Debugger-friendly zero-cost named references to specific locations in an array

Question

struct A
{
    int a   = 1;
    short b = 2;
    char c  = 3;
}

struct B
{
    using arr_type = array<A,3>;
    char asd = 0;
    A a1;  
    A a2;
    A a3;

    // is this safe to use to loop trough all 3 elements?
    arr_type* p1 = reinterpret_cast<arr_type*>(&a1);

    // or maybe this one?
    A* p2 = &a1;
};

Can I safely use p1 or p2 to loop from a1...a3 ?

B b;

for (int i = 0; i < 3; i++)
{
     cout << p1[i];
     cout << p2[i];
}

The reason why it's not a simple array is because I want each "item" to have a proper name.

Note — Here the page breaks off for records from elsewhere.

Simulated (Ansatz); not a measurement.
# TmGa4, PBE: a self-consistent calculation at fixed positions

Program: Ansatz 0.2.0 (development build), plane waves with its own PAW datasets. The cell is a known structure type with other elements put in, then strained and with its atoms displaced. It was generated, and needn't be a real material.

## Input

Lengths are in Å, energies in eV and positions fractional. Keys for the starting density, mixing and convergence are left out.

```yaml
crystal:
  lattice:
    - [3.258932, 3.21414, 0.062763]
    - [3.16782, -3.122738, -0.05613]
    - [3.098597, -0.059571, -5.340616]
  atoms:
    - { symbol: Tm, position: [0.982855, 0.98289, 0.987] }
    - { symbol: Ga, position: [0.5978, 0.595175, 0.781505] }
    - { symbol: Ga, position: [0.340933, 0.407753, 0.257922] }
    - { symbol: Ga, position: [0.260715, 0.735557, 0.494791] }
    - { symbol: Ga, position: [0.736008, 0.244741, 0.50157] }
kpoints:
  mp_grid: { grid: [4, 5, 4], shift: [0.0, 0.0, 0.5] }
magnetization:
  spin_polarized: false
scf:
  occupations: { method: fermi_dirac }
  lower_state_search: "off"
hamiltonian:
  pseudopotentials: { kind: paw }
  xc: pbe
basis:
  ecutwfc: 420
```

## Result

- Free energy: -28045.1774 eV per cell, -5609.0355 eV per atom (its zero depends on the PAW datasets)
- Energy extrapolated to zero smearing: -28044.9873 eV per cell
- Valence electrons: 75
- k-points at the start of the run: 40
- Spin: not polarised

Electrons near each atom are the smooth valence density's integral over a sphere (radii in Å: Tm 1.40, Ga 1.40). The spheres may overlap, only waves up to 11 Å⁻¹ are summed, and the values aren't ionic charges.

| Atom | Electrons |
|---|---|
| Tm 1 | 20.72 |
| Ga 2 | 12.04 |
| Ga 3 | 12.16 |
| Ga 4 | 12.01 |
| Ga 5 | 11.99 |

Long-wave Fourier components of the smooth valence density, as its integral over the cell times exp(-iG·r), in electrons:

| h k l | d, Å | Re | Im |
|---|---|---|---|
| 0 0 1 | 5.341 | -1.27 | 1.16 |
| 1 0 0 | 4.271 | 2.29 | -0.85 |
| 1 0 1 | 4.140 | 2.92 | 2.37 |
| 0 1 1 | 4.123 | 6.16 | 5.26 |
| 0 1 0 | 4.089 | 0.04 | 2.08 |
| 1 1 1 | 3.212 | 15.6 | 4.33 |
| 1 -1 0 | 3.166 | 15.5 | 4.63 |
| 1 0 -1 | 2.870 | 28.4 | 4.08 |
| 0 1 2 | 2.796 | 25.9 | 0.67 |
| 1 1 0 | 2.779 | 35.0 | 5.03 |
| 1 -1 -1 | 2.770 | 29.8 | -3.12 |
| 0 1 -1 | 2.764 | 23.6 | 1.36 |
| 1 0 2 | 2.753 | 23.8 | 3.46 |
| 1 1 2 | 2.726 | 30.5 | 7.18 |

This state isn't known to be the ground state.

I could instead use the union approach, but the C++ prohibits anonymous structs (altho this is not a problem for me since MSVC supports this and GCC seems to support it as well);

union E
{
    A arr[3];
    struct {
        A a1;
        A a2;
        A a3;
    };
};

And the following is clearly safe, but it has a 4 byte overhead for each reference. Which I don't like. (Plus the cost to initialize the references..)

struct B
{
    char asd;
    A arr[3];  
    A& a1 = arr[0];
    A& a2 = arr[1];
    A& a3 = arr[2];
};

And this one has no overhead but for my very specific case, it's not good enough.

struct B
{
    char asd;
    A arr[3];  
    A& a1() { return arr[0] };
    A& a2() { return arr[1] };
    A& a3() { return arr[2] };
};

I'm gonna be using those a1, a2, a3 names very often, and it's harder to debug them if they are function calls in visual studio. And again, I'm going to be using those fields a lot, so I want to be able to check their values easily.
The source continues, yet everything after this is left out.